I’m Dan Snyder and I love jokes, ok?

Editor’s note: In the wake of a disappointing season, some have chosen to take the opportunity to make fun of the Redskins organization, it’s owner, and even it’s play-by-play radio team. Here to respond is Washington Redskins owner Dan Snyder.

First off, let me just say, I love jokes, guys. Seriously, ask any of my friends. I’m one of the funniest guys they know. I’m always telling jokes in the owner’s box (it’s true, even though the camera always seems to catch me looking like I just swallowed a spoonful of thumbtacks). Seriously though, ask Tom Cruise. He loves my jokes, and he’s one of the most normal, level-headed guys I know. Sure, sometimes my jokes might get a little off-color, but it’s all in good fun. That’s what jokes are for, right? Fun. And nobody knows fun and jokes and humor like I do.
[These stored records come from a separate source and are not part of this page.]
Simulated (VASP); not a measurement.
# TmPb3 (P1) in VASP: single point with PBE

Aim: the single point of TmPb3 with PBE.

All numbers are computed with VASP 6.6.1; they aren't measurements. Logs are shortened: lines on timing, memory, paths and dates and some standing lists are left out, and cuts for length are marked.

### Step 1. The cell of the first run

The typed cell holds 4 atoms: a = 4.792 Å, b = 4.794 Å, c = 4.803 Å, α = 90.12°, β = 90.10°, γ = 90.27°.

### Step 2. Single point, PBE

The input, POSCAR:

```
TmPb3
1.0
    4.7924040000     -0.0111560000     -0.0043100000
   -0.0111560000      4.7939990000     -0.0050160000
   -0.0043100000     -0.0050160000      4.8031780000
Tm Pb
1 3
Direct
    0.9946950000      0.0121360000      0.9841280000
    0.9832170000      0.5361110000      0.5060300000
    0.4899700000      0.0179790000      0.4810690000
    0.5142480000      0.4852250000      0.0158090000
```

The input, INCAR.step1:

Hey, that reminds me, have you heard the one about the NFL franchise that refused to cow-tow to a bunch of oversensitive Native Americans and whiny liberals? Ahhh, shoot… I can’t remember how it goes exactly, but it ends with the owner telling them all to fuck off. See? Hilarious. It’s all about the delivery on that one.

But guys, sometimes jokes can cross the line into hurtful. I know this as much as anyone because I’ve been hurt by jokes plenty of times. Well, people said they were “jokes,” but they weren’t. They were mean and insensitive. Sure, it’s healthy to have a laugh at your own expense every once in while, but there’s a fine line between funny and malicious. Take that hack Dave McKenna, for example. I mean, an alphabetical list of why I suck? Guys, I read that list and it wasn’t even funny at all (OK, so I didn’t read it, but my assistant read it to me, so I know it was mean spirited.) The picture of me with drawn on devil horns? That’s junior high stuff, not to mention anti-Semitic. Selling rancid peanuts? Hey, if the fans want me to land the big fish like Albert Haynesworth, you gotta make some sacrifices. That’s just business. Same with suing that grandmother. Guys, someone has to mind the shop. (Isn’t that what the working class folks say?) And so what, I cut down a couple trees on federally protected land. Big whoop. What’s the use of having a Montgomery County mansion if you can’t see the Potomac? Any of you would have done the same thing.

But guys, if there’s one thing I know about jokes, it’s that you have to be careful because feelings can get hurt. The things Dave the Hack said about me were hurtful. That’s why I sued the living shit out of him and his employer, even if some of those things were technically true. OK, so they were all technically true, but they were still hurtful. Sometimes, after yet another Redskins loss, I’d just stay up in the owners booth until 4 a.m. drinking and eating pizzas and burgers and thinking about that article. And it hurts, guys. It hurts a lot. I know I might seem like one of those tough guys that hides his emotions well,  but I have feelings too. (Trust me, I’ve talked to every doctor in the world to try and get them surgically removed, but they’re still there.)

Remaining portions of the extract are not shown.